SEVERANCE AGREEMENT

     THIS SEVERANCE AGREEMENT (the "Agreement") is entered into as
of the 15th day of January, 1995, by and between JAMES M. GROUT
(hereinafter "Grout") and SHONEY'S, INC., a Tennessee corporation
(hereinafter the "Company").

                      W I T N E S S E T H:

     WHEREAS, Grout has been employed by the Company as President
of the Company's Shoney's Division and has rendered valuable
services to the Company; and

     WHEREAS, on January 15, 1995, Grout submitted his resignation
to the Company, which resignation was accepted that same day; and

     WHEREAS, it is the desire of Grout and the Company to enter
into this Agreement to resolve all matters arising out of or
related to Grout's employment with the Company and the termination
of his employment with the Company;

     NOW, THEREFORE, for and in consideration of the mutual
covenants and promises contained herein, the parties hereby agree
as follows:

     1.   Termination of Employment.  Grout's employment with the
Company is hereby terminated, effective immediately.  This
Agreement supersedes all prior understandings or agreements
relating to the employment of Grout by the Company.  The respective
rights and obligations of the parties shall be governed hereafter
by the terms of this Agreement.

     2.   Severance Pay.   Subject to Section 7 hereof, the Company
will pay Grout severance pay of Four Thousand Four Hundred Forty-
Two and 31/100 Dollars ($4,442.31) per week (the "Weekly Severance
Payment"), in accordance with Employer's regular payroll policies,
for twenty-six (26) weeks, effective the week ending January 20,
1995.  If, at the end of such initial twenty-six (26) week period,
Grout has been unable to obtain other employment or means of
income, the Weekly Severance Payments, subject to Section 7 hereof,
shall be extended for an additional period ending the earlier of:
(a) such time as Grout has obtained other employment or means of
income; or (b) at the end of twenty-six (26) additional weeks.

     3.   Stock Options.

          3.1. As of the date of Grout's resignation, Grout had 
vested options remaining to purchase 19,250 shares of the Company's


common stock at exercise prices of $6.714 per share (8,750 shares),

$7.286 per share (3,500 shares) and $6.143 per share (7,000
shares).  Grout may exercise these options on or before February 1,
1995.

          3.2. As of the date of Grout's resignation, Grout also
had (or would have had within one year of his resignation) vested
options remaining to purchase 5,100 shares of the Company's common
stock at exercise prices of $14.875 per share (1,500 shares),
$20.625 per share (2,400 shares) and $23.625 per share (1,200
shares) and unvested options remaining to purchase 8,400 shares of
the Company's common stock at exercise prices of $20.625 per share
(3,600 shares) and $23.625 per share (4,800 shares).  Grout hereby
relinquishes any right to exercise these options or any other
rights or options that he has to purchase the Company's common
stock.  The terms and provisions of this Agreement shall supersede
and control over any of the terms and provisions of any agreement
between Grout and the Company with respect to any options to
purchase the Company's common stock.

     4.   Benefits and Other Matters.

          4.1. Upon payment of the appropriate premiums, Grout will
have the right to continue his participation in the Company's group
health coverage plan under the applicable COBRA regulations.

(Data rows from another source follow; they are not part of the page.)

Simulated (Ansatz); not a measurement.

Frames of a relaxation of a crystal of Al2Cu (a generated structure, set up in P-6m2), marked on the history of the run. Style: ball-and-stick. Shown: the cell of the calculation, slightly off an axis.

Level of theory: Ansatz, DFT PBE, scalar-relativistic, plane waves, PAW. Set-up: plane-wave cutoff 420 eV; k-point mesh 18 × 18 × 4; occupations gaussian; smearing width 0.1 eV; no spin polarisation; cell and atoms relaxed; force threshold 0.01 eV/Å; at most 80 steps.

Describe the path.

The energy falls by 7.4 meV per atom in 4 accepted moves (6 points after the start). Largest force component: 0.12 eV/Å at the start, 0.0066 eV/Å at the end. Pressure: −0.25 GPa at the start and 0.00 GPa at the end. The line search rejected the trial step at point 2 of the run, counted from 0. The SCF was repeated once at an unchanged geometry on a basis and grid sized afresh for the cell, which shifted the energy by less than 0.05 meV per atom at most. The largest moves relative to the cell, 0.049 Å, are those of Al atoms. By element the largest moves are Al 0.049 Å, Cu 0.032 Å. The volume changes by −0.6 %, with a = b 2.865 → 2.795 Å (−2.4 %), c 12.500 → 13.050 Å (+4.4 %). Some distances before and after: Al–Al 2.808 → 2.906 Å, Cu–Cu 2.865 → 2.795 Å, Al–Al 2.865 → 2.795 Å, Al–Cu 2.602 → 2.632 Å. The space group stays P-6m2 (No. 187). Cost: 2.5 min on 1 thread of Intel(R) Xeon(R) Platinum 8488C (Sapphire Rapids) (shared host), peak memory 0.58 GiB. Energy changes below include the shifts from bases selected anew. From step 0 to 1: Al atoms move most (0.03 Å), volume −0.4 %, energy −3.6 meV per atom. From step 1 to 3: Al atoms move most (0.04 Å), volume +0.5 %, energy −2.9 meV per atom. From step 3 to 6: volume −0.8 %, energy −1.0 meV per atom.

          4.2. Grout will receive the stock distribution for the
1994 plan year as a result of his participation in the Company's
Employee Stock Purchase Plan (the "Stock Purchase Plan").  Any
balance remaining on account for him will be returned with the
stock certificate.  Grout may not participate in the Stock Purchase
Plan after the 1994 plan year.

          4.3. Grout will receive the stock distribution of 100
shares of the Company's common stock for the 1995 plan year as a
result of his participation in the Company's Employee Stock Bonus
Plan (the "Stock Bonus Plan").  Grout also shall receive the cash
component related to such distribution at the time the distribution
is made in accordance with the terms and conditions of the Stock
Bonus Plan.  Grout will receive no further distributions from the
Stock Bonus Plan after the 1995 plan year.

          4.4. Grout will be reimbursed for any out-of-pocket
expenses incurred through January 16, 1995 in accordance with the
Company's travel and entertainment reimbursement guidelines,
provided, however, that request for reimbursement is made by
February 28, 1995.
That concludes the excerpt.